Daniela Flor Cevallos - UCL, London

  Daniela has 6 years of experience in sustainable development projects in the public and private sector. She is currently working as a consultant in projects related to the efficient use of resources in Latin America. Her research has focused on understanding complex systems to reduce the risk of failure during the implementation of policies and strategies.

During our whole life, we deal with complex systems and we make decisions based on the information we have. One of the most complex systems is love where we have to deal with multiple variables. Our love for someone changes over time and it could be affected by the love we receive, our priorities and numerous variables. Water efficiency is also a complex system and is affected by the perceived benefit we receive, our interest towards water conservation and our priorities. Every single day, we use water. We benefit from it. Water makes us feel alive. Water makes us feel clean and healthy. Water is great, right? Maybe, it is better than most of our relationships. So, why is so difficult to have a happy love story with water? The problem is that we love water so much that we want to spend a lot of time with it. Maybe we are so used to have water that we take it for granted, until our relationship becomes weak and water becomes scarce. After reaching this fragile point in our relationship, we try to solve problems with flowers or with a nice dinner, and relationships are not so simple.  Water efficiency behaviour is affected by many variables and each variable is entangled with physical and social factors.



Understanding the system

Not understanding the system is like going on a blind date and expecting it will go perfectly.  So let’s say that we go on a blind date, and we comment about the actual government, football or religion. We have three possible outcomes, our date will strongly agree, strongly disagree or be strongly indifferent. The outcome could affect the whole night! So probably a little research on Facebook or asking a friend could help us obtain the outcome that we want. The same happens with water. We can go on a date and talk about the importance of saving water, and we discover that our blind date takes showers of 30 minutes. It is a slap in our face! However, our environmental consciousness, tells us that we should take action, so we try to persuade our date, but that only makes our date angry, because we really do not understand the reason of his or her consumption.

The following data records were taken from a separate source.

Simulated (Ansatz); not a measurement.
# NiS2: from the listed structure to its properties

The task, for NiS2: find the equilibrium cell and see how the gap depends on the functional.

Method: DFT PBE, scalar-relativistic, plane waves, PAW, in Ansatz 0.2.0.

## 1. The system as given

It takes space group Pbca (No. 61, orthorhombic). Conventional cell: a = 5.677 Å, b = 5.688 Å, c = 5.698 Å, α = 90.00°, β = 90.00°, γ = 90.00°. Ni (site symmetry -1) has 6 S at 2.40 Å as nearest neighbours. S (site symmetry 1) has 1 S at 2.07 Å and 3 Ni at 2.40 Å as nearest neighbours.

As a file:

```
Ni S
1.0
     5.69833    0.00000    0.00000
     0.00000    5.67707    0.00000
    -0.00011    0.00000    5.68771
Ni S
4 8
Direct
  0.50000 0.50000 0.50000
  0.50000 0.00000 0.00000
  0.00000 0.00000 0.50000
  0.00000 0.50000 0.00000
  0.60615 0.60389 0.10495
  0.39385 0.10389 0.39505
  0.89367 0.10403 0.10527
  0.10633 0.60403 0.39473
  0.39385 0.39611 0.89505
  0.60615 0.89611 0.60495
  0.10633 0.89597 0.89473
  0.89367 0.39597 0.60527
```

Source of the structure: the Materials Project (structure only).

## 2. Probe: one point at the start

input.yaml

Currently, as an effort to understand water consumption and reduce the risk of failure in our “blind date” different methodologies to model water demand in households have been established. I constructed a model using a system dynamics approach by incorporating social, physical and technical systems. The “water consumption system” was constructed to understand the relationships among variables, showing that metering, occupancy, leakage, household type, consumer behaviour, water awareness, water cost and technology are key variables to understand the behaviour of water consumption in a household. Therefore, proposing strategies for reducing water consumption should focus on the variable or group of variables that will create the most favourable outcome.

For sure there is not an exact recipe for success in love, and there is not an exact strategy or policy that will create a perfect love story with water, but certainly we can take informed decisions based on research and understanding of the complex relationships. Findings from my research showed that the most important thing is to understand: the bigger picture.

The bigger picture: A chain of events

We have heard about love at first sight. But is it really love at first sight? Or is a chain of events that make us love someone? Love is complex, and it will depend on the mood we have at the moment we meet someone, if we had a good sleep, our beliefs toward the adequate life partner, among other things. Similarly, happens with water: Do we simply start caring about water and have an efficient water consumption? Not really. So how do we influence this chain of events? System dynamics can help us understand the bigger picture.  The results from my research showed that implementing policies or strategies independently will not reduce water consumption as much as when we implement integrated policies. Now, we could think that probably by implementing combined strategies we can reach the level of water consumption that we want and have this love at first sight with water. Promoting policies such as water meter for all, awareness and installation of efficient appliances reduced water consumption, but this reduction did not reach the expected levels. The explanation can be compared again with love and relationships.

At the beginning everything is new in a relationship so the attractiveness for someone increases over time, though, it reaches a point where it stabilises. It touches a cap. A comfort zone, where attractiveness turns into love if we have reached sufficient attractiveness. Regarding water, the model showed that metering, awareness and efficient appliances can reduce water consumption over time. However, water consumption during the years stabilises with no further reduction and does not accomplish the target stated by the UK government. This effect is caused by balancing relationships among variables, where the uptake of efficient appliances depends on awareness and cost-benefit relations. The more awareness and economic benefit in the installation of efficient appliances the more the water reduction. But at the same time when water consumption reduces, the cost-benefit relation of installing efficient appliances becomes less attractive, or we do not change our consumer behaviour because we perceive that we are water efficient. We reach our comfort zone. And if we do not find love in this zone the system does not reach its objective. Therefore, other incentives or practices should be implemented to steer this attractiveness towards water reduction into the love story that we want. The research showed that we can disrupt this comfort zone by increasing occupancy in households. If we increase occupancy by an average of three occupants per household, then a decrease of 10 percent was observed in water consumption. Increasing occupancy is difficult, so this research suggested trying to imitate high occupancy by the creation of common areas of water usage e.g. washing and drying rooms, which leads to a reduction of 8 percent in water consumption by implementing a combined policy.